EDITOR’S NOTE: In Waking up Whalley’s Corner, we delve into the area’s struggles, triumphs and what lies ahead. This is part six. Click here to read the first five parts in the series.
The hat says it all.
For a ball player, a hat speaks volumes about who you are. Where you came from. Your values. Your loyalties. Your pride.
Ball players don’t wear their hearts on their sleeves – they wear them on their heads.
Jason Skellett knows it too. That’s why he still has his hat from 25 years ago.
Does he still wear it?
Of course he does – and I knew he would. Because there are four or five other players on my Surrey Angels 30+ hardball team who show up to practice wearing a faded, worn hat from days long ago.
These guys grew up playing ball in Whalley Little League, which is approaching its 60th anniversary next year. And decades later, they still love to show it off.
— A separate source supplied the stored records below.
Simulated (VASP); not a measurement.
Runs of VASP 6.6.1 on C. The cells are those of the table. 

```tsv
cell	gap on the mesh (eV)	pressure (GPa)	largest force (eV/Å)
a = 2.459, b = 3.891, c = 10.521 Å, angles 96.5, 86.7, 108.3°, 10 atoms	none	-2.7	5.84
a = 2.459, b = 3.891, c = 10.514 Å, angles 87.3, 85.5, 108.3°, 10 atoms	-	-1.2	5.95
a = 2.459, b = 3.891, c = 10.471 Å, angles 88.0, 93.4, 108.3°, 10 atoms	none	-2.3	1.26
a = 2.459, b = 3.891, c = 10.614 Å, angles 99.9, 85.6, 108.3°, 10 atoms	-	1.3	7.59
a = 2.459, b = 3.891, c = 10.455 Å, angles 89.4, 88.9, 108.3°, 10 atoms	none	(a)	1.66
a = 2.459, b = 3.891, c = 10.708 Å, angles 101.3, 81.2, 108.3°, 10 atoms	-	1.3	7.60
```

“There’s always a great sense of pride knowing that you represent Whalley baseball, said Skellett.
“To this day… you reflect on the great sense of pride and happiness knowing that you were part of something like that.”
Longtime coach Ed Myers also knows about the magic of the “W” hat.
In his first year with Whalley, he wore his orange Whalley all-star hat everywhere he went.
“It was amazing how many people knew where that hat came from,” Myers said.
“I couldn’t believe how many times I got stopped. It was unbelievable.”
Skellett grew up in Whalley. He played Little League there from the time he was five until he was 17 and when he was 13, he played on a team that went to the Junior League World Series in 1990.
He still has all his old all-star team jackets and, of course, his beloved hat.
And 25 years later, he still finds himself drawn to Whalley Ball Park.
“To go back to the park and see a lot of the same faces that were there 20 or 25 years ago when I played, some of the same coaches and some of the same faces that are still there, watching Whalley baseball – that goes to show you that pride is still there.”
Myers is one of those familiar faces at the park.
He’s a face Skellett knows all too well from his pre-teen years as a Whalley Dodger. Myers was the the coach of Skellett’s rival Giants.
Twenty-five years later, Myers still coaches. In fact, as a Whalley Little League board member for the past 35 years, Myers has seen thousands of young people grow up in the league, including his two sons.
He still loves when former players, now men with families of their own, say hi to their old coach.
“It’s really nice to know those kids did not forget you,” he said. “Those are things these kids will never forget, playing in an organization that teaches you to be disciplined – and then they get to go back with their own kids. I think it’s something you never forget.”
Whalley baseball’s renowned reputation doesn’t come without its challenges.
I remember guys on my team telling me how their parents and coaches would show up early to pick up all the needles and used condoms from the field before game time.
I asked Myers if that’s still the case.
“It is a challenge,” he said, recalling times he arrived at the park to find people sleeping in the dugouts and finding giant holes cut in the fences so they could get in.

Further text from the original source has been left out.